Data Ingestion & Pipelines¶

Reference for SAs discussing data movement strategies with customers. Covers ingestion patterns, ETL vs. ELT, CDC, and the tooling landscape — with the emphasis on helping customers understand what they have and what it maps to in a modern stack.

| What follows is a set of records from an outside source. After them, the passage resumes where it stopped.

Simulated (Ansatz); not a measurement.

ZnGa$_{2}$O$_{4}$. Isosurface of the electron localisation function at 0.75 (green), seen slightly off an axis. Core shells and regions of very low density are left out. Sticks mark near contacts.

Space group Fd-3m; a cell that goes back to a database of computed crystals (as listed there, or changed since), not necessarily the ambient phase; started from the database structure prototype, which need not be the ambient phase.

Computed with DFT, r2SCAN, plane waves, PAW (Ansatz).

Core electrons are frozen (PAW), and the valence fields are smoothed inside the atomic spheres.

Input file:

Ingestion Pattern Overview¶

flowchart LR
    subgraph Sources
        DB[(Databases)]
        API[APIs / SaaS]
        FILES[Files / FTP]
        STREAM[Event Streams]
        IOT[IoT / Sensors]
    end
    subgraph Patterns
        BATCH[Batch]
        MICRO[Micro-Batch]
        STREAMING[Streaming]
        CDC[CDC]
    end
    subgraph Landing
        LAKE[Data Lake / Lakehouse\nBronze Layer]
        WAREHOUSE[Data Warehouse\nStaging]
        QUEUE[Message Queue\nKafka / Kinesis]
    end
    DB --> BATCH & CDC
    API & FILES --> BATCH
    STREAM & IOT --> STREAMING & MICRO
    BATCH & CDC --> LAKE & WAREHOUSE
    STREAMING & MICRO --> QUEUE --> LAKE

Batch Ingestion¶

What It Is¶

Data is collected and moved in discrete chunks on a schedule — nightly, hourly, or triggered by an upstream event. The workhorse of traditional enterprise data pipelines.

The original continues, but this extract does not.